Heroic Women in Srebrenica
Last July, the Bosnian Serb Army overran the Muslim enclave of Srebrenica, while the world turned its back. The United Nations had declared the area a safe haven, but as the Bosnian Serbs moved in, the Dutch peacekeepers assigned to protect it retreated to their Potocari headquarters, locking the gate behind them. More than 40,000 civilians were forced to flee within a matter of days.
Many of these internal refugees can be found in collective centers or worse. The recent exhumation of mass graves and the testimony of Bosnian Serb soldiers at The Hague are bringing to light the ugly details of the ethnic cleansing of Srebrenica, leaving little doubt as to the fate of the 8,000 men still missing.
The Muslim population of Srebrenica had no choice but to flee as the Bosnian Serbs looted and burned their homes, forcibly removing their men in the process. As they left, the women of Srebrenica believed they would see their men again. After all, the UN and other international organizations, not to mention the press, were everywhere. The news media, initially slow to focus attention on the missing men of Srebrenica, eventually brought their stories to light.

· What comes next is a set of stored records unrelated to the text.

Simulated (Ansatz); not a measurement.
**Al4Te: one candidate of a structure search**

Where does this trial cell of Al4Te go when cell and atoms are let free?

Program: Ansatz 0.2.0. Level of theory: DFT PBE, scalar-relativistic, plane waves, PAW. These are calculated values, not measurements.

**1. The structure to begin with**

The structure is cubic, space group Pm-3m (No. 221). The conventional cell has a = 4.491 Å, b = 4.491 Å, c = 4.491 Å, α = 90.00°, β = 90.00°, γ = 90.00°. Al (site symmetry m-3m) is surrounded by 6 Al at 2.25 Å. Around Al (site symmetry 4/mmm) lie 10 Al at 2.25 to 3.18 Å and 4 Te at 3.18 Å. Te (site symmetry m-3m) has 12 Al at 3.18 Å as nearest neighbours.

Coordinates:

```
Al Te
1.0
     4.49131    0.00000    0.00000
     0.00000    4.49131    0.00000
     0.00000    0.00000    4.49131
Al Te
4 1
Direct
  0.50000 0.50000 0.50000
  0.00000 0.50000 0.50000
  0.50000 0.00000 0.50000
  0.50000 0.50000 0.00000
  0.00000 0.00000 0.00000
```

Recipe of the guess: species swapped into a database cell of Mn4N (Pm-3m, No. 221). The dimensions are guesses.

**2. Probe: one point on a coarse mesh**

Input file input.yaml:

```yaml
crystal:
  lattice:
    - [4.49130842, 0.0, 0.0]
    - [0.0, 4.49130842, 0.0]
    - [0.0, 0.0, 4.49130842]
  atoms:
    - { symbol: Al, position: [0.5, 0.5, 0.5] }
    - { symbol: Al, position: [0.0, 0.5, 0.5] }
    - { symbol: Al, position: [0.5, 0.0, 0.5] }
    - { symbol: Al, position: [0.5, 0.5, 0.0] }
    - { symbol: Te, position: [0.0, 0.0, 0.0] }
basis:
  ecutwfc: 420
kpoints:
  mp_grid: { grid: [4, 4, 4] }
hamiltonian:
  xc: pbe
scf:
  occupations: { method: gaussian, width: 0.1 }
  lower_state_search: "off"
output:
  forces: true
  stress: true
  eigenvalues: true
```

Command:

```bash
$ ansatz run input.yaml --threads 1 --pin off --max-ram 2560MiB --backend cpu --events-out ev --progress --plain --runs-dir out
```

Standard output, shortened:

A few weeks ago I visited Dobrinja, a Sarajevo suburb which had charmed international Olympians a dozen years ago. Holes from shells and sniper-fire mar the buildings like gaping wounds. Bosnian Serb snipers sprayed their bullets only onto the Muslim side of the streets. The Bosnian Serb houses survived four years of war virtually unscathed, only to be abandoned this February by their owners when Bosnian Serb authorities convinced the residents to leave. Since then, more than 100 refugee families have resettled in some of the abandoned houses.
Azemina's family was one. They arrived in Dobrinja during the first week of April. Her family now consists of two daughters, her youngest son, a daughter-in-law, and five grandchildren. They had been living in Tuzla with a host family, sharing a small, three-bedroom house since last August. Azemina decided to move to Dobrinja, clinging desperately to the finite possibility that somehow her husband and sons are still alive.
Azemina's stare, when she saw me, seemed predictable; as a young, Asian-American woman often traveling alone, I am accustomed to curious looks. Minutes later, she exclaimed, "You were at the Tuzla airbase last July!" A week after the fall of Srebrenica and Zepa, I was in Tuzla interviewing recently arrived refugees. I was the first person to "check in on her" since that time. After seeing the squalid conditions of the refugee camp and collective centers in Tuzla last July, I had erroneously assumed that these innocent victims would be taken care of; they were not.
Many women-headed households have been reluctant to move out of the collective centers and host homes to attempt to make it on their own. Azemina's survival, however, is tenuous. When asked what would happen if the Bosnian Serb homeowners were to return, a sigh is her only response. Survivors cannot afford "what ifs," especially with all the day-to-day worries that occupy them.
The survivors of Srebrenica in Dobrinja don't receive humanitarian aid. Current policy states that refugee status - and thus, access to assistance - is city-specific. Having left Tuzla, Azemina's family has to reregister in Sarajevo in order to receive UN High Commissioner for Refugees assistance. But the Sarajevo Assembly has been dissolved, and the governmental offices of the Bosnian Republic cannot deal with "local issues." The representative elected by the refugees has tried to address this problem but the mechanism to resolve such issues doesn't exist.
Heroic women like Azemina have suffered more loss in the past year than most people see in a lifetime. All they have now is hope. The international community, having declined to come to the rescue of Srebrenica, has an obligation to aid its survivors.
*Paula Ghedini is an advocacy associate at Refugees International, a Washington-based humanitarian organization.